Aug 18th 2012 |
The Economist
JAKARTA, PHNOM PENH AND SINGAPORE | from the print edition
FOR decades the Association of South-East Asian Nations (ASEAN) has
led a largely blameless existence, untroubled by the glare of publicity
as it gently sought to bring coherence to a region of enormous political
and economic differences. Not for ASEAN the highs and calamitous lows
of, for example, the European Union. All that has now suddenly changed.

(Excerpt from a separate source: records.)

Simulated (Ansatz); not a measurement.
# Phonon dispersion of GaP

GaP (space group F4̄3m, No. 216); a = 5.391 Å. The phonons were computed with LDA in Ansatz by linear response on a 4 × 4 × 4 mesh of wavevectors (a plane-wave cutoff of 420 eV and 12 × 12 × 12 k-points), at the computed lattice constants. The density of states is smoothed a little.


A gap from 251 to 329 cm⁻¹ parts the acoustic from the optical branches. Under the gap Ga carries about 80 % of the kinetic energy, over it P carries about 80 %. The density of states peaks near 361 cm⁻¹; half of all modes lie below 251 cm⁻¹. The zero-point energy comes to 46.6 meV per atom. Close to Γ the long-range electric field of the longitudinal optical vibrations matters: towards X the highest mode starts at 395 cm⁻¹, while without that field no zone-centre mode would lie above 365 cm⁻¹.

On its 45th birthday newspapers and blogs are at last paying ASEAN
plenty of attention, though marked more by despair than praise. Some
even question its very survival.
The cause of the furore is the widening division in the ten-member
grouping over China’s maritime claims in the South China Sea. The
division was laid bare publicly at a meeting last month of ASEAN foreign
ministers in the Cambodian capital, Phnom Penh. For the first time in
its history ASEAN failed to issue a joint communiqué. Its members could
not agree on what to say about China. Broadly, those members with claims
in the South China Sea themselves—Vietnam, the Philippines, Malaysia
and Brunei, supported by Singapore and Thailand—want ASEAN to register
serious concerns over what they see as China’s belligerent actions to
enforce its claims in the waters of the South China Sea and over the
Spratly, Paracel and other islands and atolls. However, non-claimants,
mainly Cambodia supported by Laos and perhaps Myanmar, are loth to
alienate China. They go along with China’s insistence on dealing with
the issue with each country in turn. This year Cambodia holds the
rotating chair of ASEAN.
Right after the Phnom Penh fiasco, Indonesia’s foreign minister,
Marty Natalegawa, in a vigorous exercise in diplomacy, tried hard to
paper over the cracks. Since then, however, there has been no let-up in
the unASEAN-like public rowing. Last week the Philippine government sent
the Cambodian ambassador packing. He had accused the Philippines and
Vietnam of playing “dirty politics” in their push to put the South China
Sea on ASEAN’s agenda. The regional press is full of articles and
letters lambasting Cambodia’s stance.
ASEAN members had hoped to get through this crisis by establishing a
“code of conduct” for the South China Sea, yet China refuses to discuss
this idea until, it says, “conditions are ripe”. Meanwhile, a mood of
gloom pervades preparations for the next full ASEAN summit, due in
November. This time round, the countries should be able to agree on a
common position for public consumption, avoiding another unseemly row.
But that still leaves plenty of scope for private grief.
In particular, some diplomats wonder whether Cambodia is now
irretrievably in the pocket of China. If so, it would be an end to the
famous “ASEAN consensus” by which the organisation makes decisions.
Cambodia relies more than most in the region on Chinese investment and
other blandishments. It is now expected to do Beijing’s bidding. A
Cambodian diplomat says that even his government was surprised by how
fast and strongly China pressed it to defend its position at the failed
summit. Tiny Laos also depends heavily on Chinese money and goodwill, as
does Myanmar. China, as one writer puts it, may have obtained an
“outsider’s veto” over ASEAN when its interests are threatened.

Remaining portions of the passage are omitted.